5B.6 The NCEP's WRF NMM and hazardous weather prediction

Wednesday, 27 June 2007: 9:30 AM
Summit B (The Yarrow Resort Hotel and Conference Center)
Zavisa Janjic, NOAA/NWS/NCEP, Camp Springs, MD; and T. Black, M. E. Pyle, G. Manikin, E. Rogers, H. Y. Chuang, and G. DiMego

The NCEP Nonhydrostatic Mesoscale Model (NMM) has been developed building on NWP experience within the WRF effort. The dynamical core of the model was discretized following the so called mimetic approach first introduced by Arakawa. With this approach important properties of the continuous equations and differential operators are preserved in the discrete system. The conservation of energy and enstrophy improves the accuracy of the model's nonlinear dynamics. Despite the complexity of the formulation, the computational efficiency of the model has been significantly higher than the computational efficiency of most nonhydrostatic models.

The NMM has been run operationally in NCEP for several years. Since June 2006, the new end-to-end system based on the WRF NMM with 12km resolution has become the main operational regional forecasting system for North America (NAM). Efforts are under way to implement the NMM operationally as the Hurricane WRF. Finally, commencement of operational runs with 4km resolution in support of the Storm Prediction Center (SPC) operations is planned for the near future.

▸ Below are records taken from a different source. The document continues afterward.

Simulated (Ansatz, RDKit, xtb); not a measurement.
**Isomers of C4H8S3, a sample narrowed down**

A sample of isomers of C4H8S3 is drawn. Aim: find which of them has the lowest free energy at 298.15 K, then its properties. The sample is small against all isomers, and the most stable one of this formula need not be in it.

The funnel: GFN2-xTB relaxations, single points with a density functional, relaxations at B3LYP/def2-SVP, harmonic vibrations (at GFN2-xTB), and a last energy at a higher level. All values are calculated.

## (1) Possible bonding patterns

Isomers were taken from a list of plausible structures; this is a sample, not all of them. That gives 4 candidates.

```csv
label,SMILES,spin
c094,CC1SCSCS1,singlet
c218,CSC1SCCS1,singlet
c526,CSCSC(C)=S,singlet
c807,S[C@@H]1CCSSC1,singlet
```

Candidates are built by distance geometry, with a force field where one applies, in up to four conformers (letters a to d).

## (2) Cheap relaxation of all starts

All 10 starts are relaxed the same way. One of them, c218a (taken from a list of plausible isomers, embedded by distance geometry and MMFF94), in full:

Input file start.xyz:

During the first winter in operations, the new regional forecasting system showed noticeable skill in several major winter storms in different parts of the country and in different synoptic conditions. In addition to operational forecasting the model has been tested in many case studies and several validation campaigns. Further evidence has been gathered about the WRF NMM ability to predict tropical storms during the exceptionally active tropical storm season of 2005. For two consecutive years the WRF NMM participated in a carefully controlled springtime experiment in which the model was run at near-cloud resolving horizontal resolution of 4.5 km without parameterized convection. The model demonstrated ability to spin-up severe convective systems on the 24 hour time scale more frequently, and with a stronger signal, than if this were happening only by chance. This indicates that further improvements in deterministic forecasting of severe weather phenomena may be possible with increased resolution.